However, tugs were unable to free the stricken vessel at high tide today and dredging vessels have been deployed to help the refloating attempts.

A statement late last night from the vessel’s manager, Bernhard Schulte Shipmanagement (BSM), said: “Dredgers are working to clear sand and mud from around the vessel to free her. Tugboats in conjunction with Ever Given’s winches are working to shift the vessel

“BSM’s immediate priorities are to safely re-float the vessel and for marine traffic in the Suez Canal to resume.

“The continued efforts of the Suez Canal Authority and those involved in ongoing re-floating operations are greatly appreciated and BSM will continue to work closely with all parties involved in this operation,” it added.

Oil prices have spiked at the prospect of a major disruption to canal transits.

Lars Jensen, of SeaIntelligence, estimates that some 55,000 teu a day from Asia to Europe currently transits the Suez Canal as vessels continue to run full on the tradelane.

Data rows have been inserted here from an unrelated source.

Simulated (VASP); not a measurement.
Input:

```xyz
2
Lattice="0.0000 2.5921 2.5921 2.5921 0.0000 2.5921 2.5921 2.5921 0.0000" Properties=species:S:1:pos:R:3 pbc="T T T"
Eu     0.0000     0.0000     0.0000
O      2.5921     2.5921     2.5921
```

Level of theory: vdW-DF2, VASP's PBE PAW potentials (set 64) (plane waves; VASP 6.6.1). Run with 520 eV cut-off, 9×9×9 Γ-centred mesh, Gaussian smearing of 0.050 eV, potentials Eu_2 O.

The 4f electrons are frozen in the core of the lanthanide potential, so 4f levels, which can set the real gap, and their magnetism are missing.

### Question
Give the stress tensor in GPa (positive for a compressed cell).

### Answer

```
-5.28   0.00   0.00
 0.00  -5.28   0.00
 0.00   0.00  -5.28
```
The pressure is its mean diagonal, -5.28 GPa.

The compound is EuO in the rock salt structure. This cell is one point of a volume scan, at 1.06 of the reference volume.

According to eeSea data, the 2018-built Ever Given is deployed on the Ocean Alliance’s NEU6 loop and was “on time” en route to Rotterdam when the incident happened at around 8am local time yesterday.

Evergreen said it understood that the grounding of the chartered ULCV was the result of “gusting winds of 30 knots causing the ship to deviate from its course”, but said it had asked the shipowner to investigate the cause.

Yesterday a spokesperson for BSM told The Loadstar: “All crew are safe and accounted for. There have been no reports of injuries, pollution or cargo damage, and initial investigations rule out any mechanical or engine failure as a cause of the grounding.”

However, the local GAC agency suggested that the vessel had suffered a mechanical black out causing it to lose power. Indeed, a retired master mariner The Loadstar spoke to this morning said he thought power failure was the most likely cause of the casualty.

“I can’t believe that high winds caused the ship to change course as dramatically as it did, but if the ship temporarily lost all power then the wind force on the fully-loaded deck of containers could render it pretty helpless,” he said. “It must have been frightening for the officers on the bridge.”

BSM said the vessel would undergo a full inspection and that it would “cooperate fully with the relevant authorities on reports of the incident”.

Questions will be asked as to why other ULCVs following in the convoy were apparently not also affected by the strong winds, which at 30 knots are not particularly unusual.

Nevertheless, the immediate attention will be on whether the ship suffered any hull or bottom damage as a result of the grounding that requires immediate repair and possible dry-docking.

Depending on the results of the survey, the vessel could be allowed to proceed on its voyage for a later repair or, in case of immediate attention, this could involve the discharge of all of its cargo for onward relay by other Ocean Alliance vessels, with lengthy delays for consignees in Europe awaiting their cargo.

Moreover, according to casualty marine claims consultancy WK Webster, there is a possibility that, depending on the outcome, owners may decide to declare General Average.